With some extra knowledge about how to find a pet-friendly rental or negotiate with your landlord, there’s no reason you can’t find a suitable place to live and keep your pet by your side. Here are some tips for finding your ideal pet-friendly rental so you and your furry family can stay together.

Plan ahead

While sometimes life catches us by surprise with a sudden relocation, the more time you have to plan, the more likely you’ll be able to find your ideal pet-friendly rental. Pet-friendly rentals are often in high demand, so it is important to start your search early.

You can also plan ahead in more unconventional ways — for example, by training your pet or passing the Canine Good Citizen test. You’ll put both you and your pet in a position for success with your new landlord and any other tenants if you’re confident that they will be respectful of others (including not jumping on new people) and have a handle on any behavior that may cause them to be loud (such as separation anxiety). A letter of reference from previous landlords regarding your pet’s good behavior and preparing a pet resume can help too.

How to find a pet-friendly apartment

Before you begin your search for a pet-friendly apartment, you should be aware that you may have to be willing to live in a less desirable location if you want to rent a pet-friendly rental. Also, be aware that most leases have pet restrictions, so even if you find an apartment that doesn’t mention a ban on pets in its listing description, it is important to read the lease carefully before signing it.

That said, even if a lease does not allow pets, you may be able to work with the landlord to get an exception. There are also many great pet-friendly apartments out there — you just need to put in the work to find them.

Where can you find pet-friendly rental listings?

There are a number of sources for finding pet-friendly rental listings, including:

  1. Local animal shelters, humane societies, and rescues: Some organizations maintain printed or online listings of pet-friendly landlords, buildings, or even post pet-friendly vacancies on old-fashioned pushpin bulletin boards.

  2. Local businesses: You can look for rental listings in real estate offices and community centers, as well as your local vet’s office, pet boarding facilities, and pet supply stores.

  3. Rental listing websites: Many rental listing websites allow you to search for listings that allow dogs, cats, or both, such as Peoplewithpets.com. Other traditional rental search websites, such as Zillow.com and Trulia.com, have filters for pet-friendly listings. Even if a site doesn’t have a specific filter, however, you can search listings by keywords such as “pet” “dog,” or “cat” in the search box to find listings that may include phrases such as “dogs ok” or “small pet allowed” in the listing description.

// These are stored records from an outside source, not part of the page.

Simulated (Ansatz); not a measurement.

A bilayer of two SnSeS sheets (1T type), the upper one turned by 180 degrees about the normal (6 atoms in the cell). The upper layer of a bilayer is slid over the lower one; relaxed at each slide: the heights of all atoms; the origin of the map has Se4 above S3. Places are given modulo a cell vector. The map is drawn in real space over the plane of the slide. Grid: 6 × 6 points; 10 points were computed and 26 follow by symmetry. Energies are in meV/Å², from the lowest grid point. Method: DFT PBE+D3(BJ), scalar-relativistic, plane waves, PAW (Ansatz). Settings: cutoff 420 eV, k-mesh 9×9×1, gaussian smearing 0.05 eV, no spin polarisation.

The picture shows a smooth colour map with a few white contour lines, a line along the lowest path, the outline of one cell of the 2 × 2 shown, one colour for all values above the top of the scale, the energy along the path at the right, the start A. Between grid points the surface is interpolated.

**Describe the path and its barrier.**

  4. Craigslist: For metropolitan markets (and, increasingly, many rural communities), Craigslist.org is the most well-known (and free) site for listing rentals and may offer more untraditional arrangements (like sublets) that could work well for you and your pet.

What is a pet-friendly lease agreement?

You may find that your lease includes a pet agreement, also known as a pet addendum. This agreement is a document that legally establishes that the landlord is allowing the tenant (in this case, you) to have a pet in their apartment. The agreement, however, usually comes with rules that the tenant must follow, including assuming responsibility for the pet and any damages that they may cause to the property.

Research rental pet agreements

Before you sign a rental pet agreement, make sure to do some research to make sure the agreement you’re signing is reasonable and that you can meet all of its requirements. Pet agreements are legally binding documents, after all.

Sample pet agreements

Most pet agreements are straightforward and reasonable. Take, for instance, this sample pet agreement from California, which requires that tenants essentially take care of and clean up after their pet, do all they can to keep them from being unnecessarily noisy or otherwise disturbing to neighboring tenants, and agree to pay for any damage their pets cause the property.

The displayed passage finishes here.